However, Chattanooga,
tucked in the southeast corner of Tennessee, may force me to question my
skepticism of spontaneously-kindled love.
I first
visited Chattanooga four years ago. It
was at the end of a long day. With a
traveling companion, we’d watched the first seven innings of a minor league
ballgame in Nashville, taken a tour of the former home of Barbara Mandrell
(which gave me a story of false environmentalism that I’ll recount in my next
post), and then driven 140 miles to Chattanooga to see another minor league ballgame.
By the time
we arrived at our Chattanooga hotel, within walking distance of the ballpark,
the game was already underway. After a
fumbled registration process, it was the third inning before we finally found
our seats.
But even
with my disappointment at our late arrival, something about Chattanooga had already
captured my attention. Perhaps it was how
one arrives at the town, skirting a corner of Alabama, dipping into Georgia,
and then swinging back into Tennessee just before Chattanooga presents
itself. Perhaps it was the rocky
outcropping on which the ballpark, overlooking downtown and reached via a
sidewalk escalator, is situated. Perhaps
it was having a hotel within a short walk of the ballpark, always a turn-on to my
sense of urbanism. Whatever it was, by
the time I laid my head on my pillow, I was dreaming of a return visit.
So this past
summer, when my buddies and I chose the south for our annual minor league
baseball trip, one of my goals was putting Chattanooga on the itinerary. I was lucky.

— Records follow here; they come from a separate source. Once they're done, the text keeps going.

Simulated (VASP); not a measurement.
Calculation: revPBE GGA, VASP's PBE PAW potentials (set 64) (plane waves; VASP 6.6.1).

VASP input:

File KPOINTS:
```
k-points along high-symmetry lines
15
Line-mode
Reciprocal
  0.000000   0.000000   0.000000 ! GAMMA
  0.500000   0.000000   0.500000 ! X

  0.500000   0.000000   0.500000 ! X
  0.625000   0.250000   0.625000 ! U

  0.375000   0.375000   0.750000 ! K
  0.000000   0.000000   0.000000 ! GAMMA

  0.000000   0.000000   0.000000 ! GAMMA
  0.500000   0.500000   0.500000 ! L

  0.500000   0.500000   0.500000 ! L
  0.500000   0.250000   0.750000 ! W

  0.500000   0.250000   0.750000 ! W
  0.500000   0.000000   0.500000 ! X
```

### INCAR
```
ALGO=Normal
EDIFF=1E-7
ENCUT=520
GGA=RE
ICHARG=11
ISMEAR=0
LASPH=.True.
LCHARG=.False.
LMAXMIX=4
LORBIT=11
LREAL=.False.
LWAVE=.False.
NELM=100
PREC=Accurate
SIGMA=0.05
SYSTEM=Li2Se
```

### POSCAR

Chattanooga fit conveniently, almost essentially, into our schedule.
Indeed, the minor
league schedules laid out so well that I could have made Chattanooga a two-night
stop. But I feared that would be too
much too soon. Much like inviting a new
girlfriend to a football-watching party too early in a relationship, I was
hesitant to show off Chattanooga to my traveling companions until my initial
appreciation of her charms had been reconfirmed.
I needn’t
have worried. All three of us quickly
saw the delightful qualities of Chattanooga and spent a fine afternoon exploring
the town, driving up Lookout Mountain, and settling into a downtown brewpub for
an appreciation of local beverage production.
To touch
upon the urbanist highlights we noted, there was an elegant brick-faced
multi-family development only blocks from downtown, set back from the street by
small, but nicely detailed door yards and served by a short funicular.
Nearby was the
Bluff View Arts District, anchored by the Hunter Museum of
American Art and with many of the old, stately neighborhood
homes now converted to art galleries. My
traveling party wandered the public sculpture garden and was then seduced by the
aromas wafting from the bakery across the street, incongruously but delightfully
located in an old mansion.
It was in
the bakery where we made the one slip of our Chattanooga visit. One of my traveling companions, as he paid
for a pair of bronzed pretzels fresh from the oven, noted how impressed we were
with Chattanooga, especially considering it was “in the middle of nowhere”.
As the smile
froze on the lips of the theretofore friendly young lady who was ringing up the
purchase, the third companion reassured her that “We’re still teaching our
friend how to give compliments.”
Moving onward,
we crossed the Tennessee River to take a quick look at a walkable district on the
north shore and returned to the south bank where we viewed the University of
Tennessee at Chattanooga.
After our
outing up Lookout Mountain, we came back downtown to a brewpub fronted by
whimsical sidewalk art reflecting the river orientation of the town.
While
enjoying golden beverages, our waitress offered her version of the rebirth of
downtown. As she told the story, she was
raised nearby but rarely visited downtown Chattanooga in her youth because it
was a dangerous, scary place. But the construction
of a downtown aquarium in the early 1990s had begun to change the nature of downtown,
proof that the seeds of urbanism can come from unexpected sources.
The waitress
had now been working downtown for twenty years and loved it.
Of course, we
finished our day at the downtown ballpark, watching the Tennessee sky turn orange
and purple behind the leftfield fence.
None of this is meant to imply that
Chattanooga is an urban paradise. The downtown
block pattern is bigger than would be desirable. Also, the downtown doesn’t show the daily vibrancy
for which I could wish, with several establishments closed on a pleasant
Tuesday afternoon in the heart of summer.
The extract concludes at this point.